To learn the basics, we turned to Michael Williams, coauthor of www.rogueinvestor.com, a website devoted to tax lien investments. Periodically, he says, a county has an auction to raise taxes that weren't paid on property in its jurisdiction. To entice investors, a mandated interest rate is added. The rate varies from state to state, but usually ranges from 10 to 24 percent per year. The state then creates what is called a tax lien certificate. This is the physical piece of paper that gives the investor a legal claim to the investment.

An investor who buys the tax lien certificate issued for the property is essentially paying off the tax debt. The property owner now owes the tax lien investor all the back taxes plus the interest due.

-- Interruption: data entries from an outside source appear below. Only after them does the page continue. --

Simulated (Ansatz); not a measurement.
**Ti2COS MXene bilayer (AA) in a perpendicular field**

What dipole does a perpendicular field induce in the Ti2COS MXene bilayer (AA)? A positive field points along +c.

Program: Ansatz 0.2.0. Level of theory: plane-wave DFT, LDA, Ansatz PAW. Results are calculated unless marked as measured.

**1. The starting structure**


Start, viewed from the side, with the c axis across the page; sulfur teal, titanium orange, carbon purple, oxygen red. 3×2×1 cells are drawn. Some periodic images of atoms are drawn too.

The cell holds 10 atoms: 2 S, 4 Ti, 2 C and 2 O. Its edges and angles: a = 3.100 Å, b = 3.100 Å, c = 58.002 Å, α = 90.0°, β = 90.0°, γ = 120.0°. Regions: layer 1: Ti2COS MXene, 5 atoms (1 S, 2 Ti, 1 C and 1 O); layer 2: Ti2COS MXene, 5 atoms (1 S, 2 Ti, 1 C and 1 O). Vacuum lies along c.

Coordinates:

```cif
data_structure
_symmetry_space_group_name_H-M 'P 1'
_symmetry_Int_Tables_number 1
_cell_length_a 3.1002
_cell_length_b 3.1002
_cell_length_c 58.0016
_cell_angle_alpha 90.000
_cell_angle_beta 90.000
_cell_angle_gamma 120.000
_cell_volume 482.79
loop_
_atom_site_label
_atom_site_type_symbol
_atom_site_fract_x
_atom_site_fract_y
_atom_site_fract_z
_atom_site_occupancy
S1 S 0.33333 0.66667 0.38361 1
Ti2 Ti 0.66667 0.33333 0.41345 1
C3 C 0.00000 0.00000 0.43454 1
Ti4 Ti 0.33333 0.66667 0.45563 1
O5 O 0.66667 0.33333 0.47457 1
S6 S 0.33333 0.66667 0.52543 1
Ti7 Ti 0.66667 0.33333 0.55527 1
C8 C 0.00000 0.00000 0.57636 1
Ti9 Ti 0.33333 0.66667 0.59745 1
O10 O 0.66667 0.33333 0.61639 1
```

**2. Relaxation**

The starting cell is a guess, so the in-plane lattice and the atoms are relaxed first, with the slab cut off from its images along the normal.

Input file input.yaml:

In about 95 percent of the cases, the property owner eventually comes up with the money, including any interest due. Sometimes, however, the owner can't come up with the money during the required period of time. In most states, the property is then forfeited to the investor. The investor then forecloses on the property and, in return for paying all remaining liens, taxes, and penalties due, receives the entire property, often for a fraction of what it's worth.

Mr. Williams likes tax liens because they offer a high return – 10 percent to 24 percent is not uncommon, and 100 percent is sometimes possible – and are relatively low risk because they are tied to real estate. The sales are run by local governments, so they're typically well documented and regulated.

These are not liquid investments, however. "You don't know exactly when you will be paid, and in the case of deeds, you're buying real estate, which must be sold or rented to realize income or capital gains," he says.

Plus, title companies sometimes won't issue title insurance for some time on any property bought at a tax deed sale. And purchasing tax liens and deeds requires cash. Although you can buy liens for as little as $25, Williams says, to really get started, you should plan to invest at least $5,000 to $10,000.